Select each subquery row as a column (or: column to row conversion)

So, this one’s got me stumped. Let’s say I have these tables:


Table: Cars
+-------+-------+
| CarID | Make  |
+-------+-------+
| 1     | Ford  |
| 2     | Chevy |
| 3     | Dodge |
+-------+-------+

Table: People
+-------+-------+---------+-------+
| PerID | Name  | Phone   | Email |
+-------+-------+---------+-------+
| 1     | Alice | 1234567 | a@a.a |
| 2     | Bob   | 8912345 | b@b.b |
| 3     | Chuck | 5678912 | c@c.c |
+-------+-------+---------+-------+

Table: CarsOwnedByPeople
+-------+-------+
| PerID | CarID |
+-------+-------+
| 1     | 1     |
| 2     | 2     |
| 3     | 3     |
| 3     | 2     |
+-------+-------+

This isn’t the actual data I’ll be using (it’s actually a educational group membership program), but I think this analogy is easier to explain.

So, we can see that:

Alice owns Ford, !Chevy, !Dodge
Bob owns Chevy, !Ford, !Dodge
Chuck owns Dodge, Chevy, !Ford

Now, I need to get a list of ownership status of each car for each person. The catch is that I need to have them each in their own column (not CONCATed or GROUP_CONCATed into one column) and I’m trying to avoid doing a COUNT(*) on the Cars table.
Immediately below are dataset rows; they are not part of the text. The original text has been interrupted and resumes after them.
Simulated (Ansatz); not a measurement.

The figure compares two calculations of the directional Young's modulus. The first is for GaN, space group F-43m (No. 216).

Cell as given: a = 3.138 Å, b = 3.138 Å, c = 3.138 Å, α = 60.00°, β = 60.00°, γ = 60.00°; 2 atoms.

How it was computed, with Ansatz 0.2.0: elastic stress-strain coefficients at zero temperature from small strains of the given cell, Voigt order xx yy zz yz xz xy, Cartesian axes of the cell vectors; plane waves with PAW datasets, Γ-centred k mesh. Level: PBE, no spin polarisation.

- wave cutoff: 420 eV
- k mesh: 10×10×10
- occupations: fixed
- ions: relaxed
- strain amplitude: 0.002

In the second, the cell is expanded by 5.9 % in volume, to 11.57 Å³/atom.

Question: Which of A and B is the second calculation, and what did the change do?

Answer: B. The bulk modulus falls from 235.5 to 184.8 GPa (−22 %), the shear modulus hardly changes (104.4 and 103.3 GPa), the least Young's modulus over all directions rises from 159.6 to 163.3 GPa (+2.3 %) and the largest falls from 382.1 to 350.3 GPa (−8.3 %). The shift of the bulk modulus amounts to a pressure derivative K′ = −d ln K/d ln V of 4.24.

What I need to get as a result is:


+-------+---------+-------+------+-------+-------+
| Name  | Phone   | Email | Ford | Chevy | Dodge |
+-------+---------+-------+------+-------+-------+
| Alice | 1234567 | a@a.a | 1    | 0     | 0     |
| Bob   | 8912345 | b@b.b | 0    | 1     | 0     |
| Chuck | 5678912 | c@c.c | 0    | 1     | 1     |
+-------+---------+-------+------+-------+-------+

So, basicaly, I need to convert the rows of the Cars table into columns in this results table.

Is this even possible?

yeah, it’s possible, but it’s ugly and clumsy in sql

please explain why it’s so hard for you to do this in your application language (php or whatever), which is where cosmetic re-arranging of query results should be taking place…

Well, yes, of course I can do this in PHP, but I figured it would be more eloquent and efficient with MySQL.

Also, curiosity :slight_smile:

it is the opposite, harder to do in sql, easier to do in the front end application. As r937 says, that’s where cosmetic changes to the data belong.

Okeydokey.

…but just to the point of curiosity, how would one go about doing this within MySQL anyway?

It’s called a PIVOT TABLE query. Google for that and you should be able to find both examples of such queries, and further evidence in support of why it’s often wiser to handle this at the application level.